Reputation: 7922
import pandas as pd
I have a dataframe:
df=\
pd.DataFrame.from_dict({'A':['a','b','b','c','d','d','c','b'],
'B':['p','q','p','q','r','r','p','q']})
ie
A B
0 a p
1 b q
2 b p
3 c q
4 d r
5 d r
6 c p
7 b q
If a value appears in column B
, it surely does not appear in column A
and vice-versa. The post Cooccurence matrix from pandas dataframe discusses a similar setup, but there are important differences: the form of both input and output there is different (though similar information content). It also does not require the columns to have distinct set of entries, unlike my current post.

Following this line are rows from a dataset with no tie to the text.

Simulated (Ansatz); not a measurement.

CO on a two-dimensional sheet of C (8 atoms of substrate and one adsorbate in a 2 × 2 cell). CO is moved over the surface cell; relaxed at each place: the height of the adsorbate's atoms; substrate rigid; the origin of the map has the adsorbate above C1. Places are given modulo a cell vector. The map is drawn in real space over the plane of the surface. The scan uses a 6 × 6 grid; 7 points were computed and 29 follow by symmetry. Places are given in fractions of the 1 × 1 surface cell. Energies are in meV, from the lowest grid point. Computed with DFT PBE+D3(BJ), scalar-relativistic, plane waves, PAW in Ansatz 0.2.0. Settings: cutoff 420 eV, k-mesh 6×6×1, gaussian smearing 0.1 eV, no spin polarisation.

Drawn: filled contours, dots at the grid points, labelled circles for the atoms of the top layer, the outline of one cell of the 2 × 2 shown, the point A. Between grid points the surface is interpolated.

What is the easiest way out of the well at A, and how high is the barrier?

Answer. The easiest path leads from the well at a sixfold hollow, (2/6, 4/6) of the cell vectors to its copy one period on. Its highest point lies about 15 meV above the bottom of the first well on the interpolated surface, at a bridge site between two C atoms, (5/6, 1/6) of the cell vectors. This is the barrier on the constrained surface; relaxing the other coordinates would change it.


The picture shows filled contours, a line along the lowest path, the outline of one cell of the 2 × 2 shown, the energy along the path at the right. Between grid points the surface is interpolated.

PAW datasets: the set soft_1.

I want to create a new dataframe, which shows how many times each entry from A
appeared together with each entry from A
. I would like the column of this new dataframe to be entries from df
's column A
, so the result would look like this:
res=\
pd.DataFrame.from_dict({'B':['p','q','r'],
'a':[1,0,0],
'b':[1,2,0],
'c':[1,1,0],
'd':[0,0,2]})
ie:
B a b c d
0 p 1 1 1 0
1 q 0 2 1 0
2 r 0 0 0 2
How can I transform df
to the dataframe described above?
A)
Using this answer to the question Group by two columns and count the occurrences of each combination in Pandas, I came up with:
df.groupby(['A','B']).size().to_frame(name = 'size').reset_index()
ie
A B size
0 a p 1
1 b p 1
2 b q 2
3 c p 1
4 c q 1
5 d r 2
Which is similar, but in a different form. Probably could transform it to my form but probably a more efficient method exists.
B)
Based on this, tried:
df.pivot_table('A', aggfunc='count').fillna(0)
But this gives ValueError: No group keys passed!
. I am unsure whether the linked post is worked where it was posted, so I abandoned this path.
C)
Based on this answer to the question Cooccurence matrix from pandas dataframe, I came up with this:
s=df.stack().str.get_dummies().sum(level=0).ne(0).astype(int)
s=s.T.dot(s).astype(float)
np.fill_diagonal(s.values, np.nan)
s=s[['a','b','c','d']].drop(index=['a','b','c','d'])
s.index.name = 'B'
s=s.astype(int)
s.reset_index(inplace=True)
ie
B a b c d
0 p 1 1 1 0
1 q 0 2 1 0
2 r 0 0 0 2
Which is what I want. It is rather convoluted and long solution however. I would prefer a more compact one.
Upvotes: 3
Views: 198
Reputation: 61930
Use crosstab:
import pandas as pd
df = pd.DataFrame.from_dict(
{
"A": ["a", "b", "b", "c", "d", "d", "c", "b"],
"B": ["p", "q", "p", "q", "r", "r", "p", "q"],
}
)
res = pd.crosstab(df['B'], df['A'])
print(res)
Output
A a b c d
B
p 1 1 1 0
q 0 2 1 0
r 0 0 0 2
Upvotes: 6